NASCAR’s new winged car is still, a year on now, such an unknown, particularly at mid-sized tracks like Texas.
  “This is still all foreign ground for us,” Biffle says. “Even though we’ve run this car, there’s still a tremendous amount we do not know.
  “And if you get off a little bit—I mean, say on your splitter (front nose) balance, like 30-thousandths….you’re talking about such a fine line.
  “And if something changes a tiny bit in the race – say, the (shock) bump-stop gets a little weak, or you change tire pressure—you can go from being one of the faster cars to trying to stay on the lead lap all of sudden. 
  “We’ve seen that with Jimmie Johnson, and Kasey Kahne.
  “With this car the window is so small.
  “Jeff Burton hit it on the nail head (at Bristol). Carl (Edwards) got it just perfect at California.  Kyle Busch got going good at Atlanta.
  “It’s just such a fine line it’s easy to miss it.”


 Is Biffle riding a wave? Not quite, not yet. But it may be coming. He’s a streak player, and that streak may be coming.
  “You just work at it and work at it and work at it,” he says. “This sport is so humbling and so tough: One day you feel you’re pretty good, and the next day you’re way behind. 
  “It is hard to keep a level head, and keep consistency. That’s the most difficult thing—because when you’ve got something that’s working, then all of a sudden it changes. 
  “So you always try to make a positive and build on that.
  “But last year at Loudon our first race there we were 49th-quickest, the slowest car there. I had run top-five all of the previous races, so that was the most disappointing point in my career.

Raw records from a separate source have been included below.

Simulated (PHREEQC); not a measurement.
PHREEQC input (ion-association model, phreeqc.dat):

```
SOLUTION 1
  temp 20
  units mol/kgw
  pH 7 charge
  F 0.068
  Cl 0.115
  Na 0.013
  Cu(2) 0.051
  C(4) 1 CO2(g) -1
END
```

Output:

  “But by the end of the year we came back and ran top-10 most of the (September) race and finished 13th. 
  “Then we take the car to Dover (the following week), and we’re try to catch Carl at the end and finish second. 
  “We go to Phoenix and finish second, but five or six more laps we would have caught Jimmie Johnson.
    “Then the season was over…and we’ve picked up right this year where we left off last year.”